In a previous post, I presented (generalized) linear regression from a linear algebra point of view (namely, the “normal equations”) and in this post, I discuss yet another take on the problem, this time using gradient descent.

Gradient descent isn’t particularly fascinating for this particular task (as we know closed, analytical expressions for obtaining the parameters), but linear regression is the simplest example of gradient descent I could come up with without being completely trivial.

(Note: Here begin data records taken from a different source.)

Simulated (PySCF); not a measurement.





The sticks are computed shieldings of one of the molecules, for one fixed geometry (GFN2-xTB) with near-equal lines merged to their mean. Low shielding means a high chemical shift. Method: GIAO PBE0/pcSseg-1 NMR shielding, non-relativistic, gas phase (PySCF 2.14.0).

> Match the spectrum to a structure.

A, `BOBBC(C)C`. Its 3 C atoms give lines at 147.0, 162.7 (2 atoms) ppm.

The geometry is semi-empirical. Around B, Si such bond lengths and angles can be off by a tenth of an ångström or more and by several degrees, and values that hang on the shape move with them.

So we have a bunch of $n$ points $\{(x_i,y_i)\}_{i=1}^n$, and we want to fit a line of equation $a+bx$ through them, minimizing some error function. Usually, we use the least mean square error (which corresponds to “vertical offsets“) because it usually yields easier analytical solutions. Let us define

$\hat{y}_i=\hat{y}(x_i)=a+bx_i$,

and the error function

$E(a,b)=\displaystyle\sum_{i=1}^n\left(y_i-\hat{y}_i\right)^2$.

Since $E(a,b)$ is convex in both $a$ and $b$, we can solve

$\displaystyle\frac{\partial E(a,b)}{\partial a}=0$ and $\displaystyle\frac{\partial E(a,b)}{\partial b}=0$

for $a$ and $b$. After quite a bit of algebra, we find

$\displaystyle a=\frac{\left(\sum_i y_i\right)\left(\sum_i x_i^2\right)-\left(\sum_i x_i\right)\left(\sum_i x_iy_i\right)}{n\left(\sum_ix_i^2\right)-\left(\sum_i x_i\right)^2}$

and

$\displaystyle a=\frac{n\left(\sum_i x_iy_i\right)-\left(\sum_i x_i\right)\left(\sum_i y_i\right)}{n\left(\sum_ix_i^2\right)-\left(\sum_i x_i\right)^2}$.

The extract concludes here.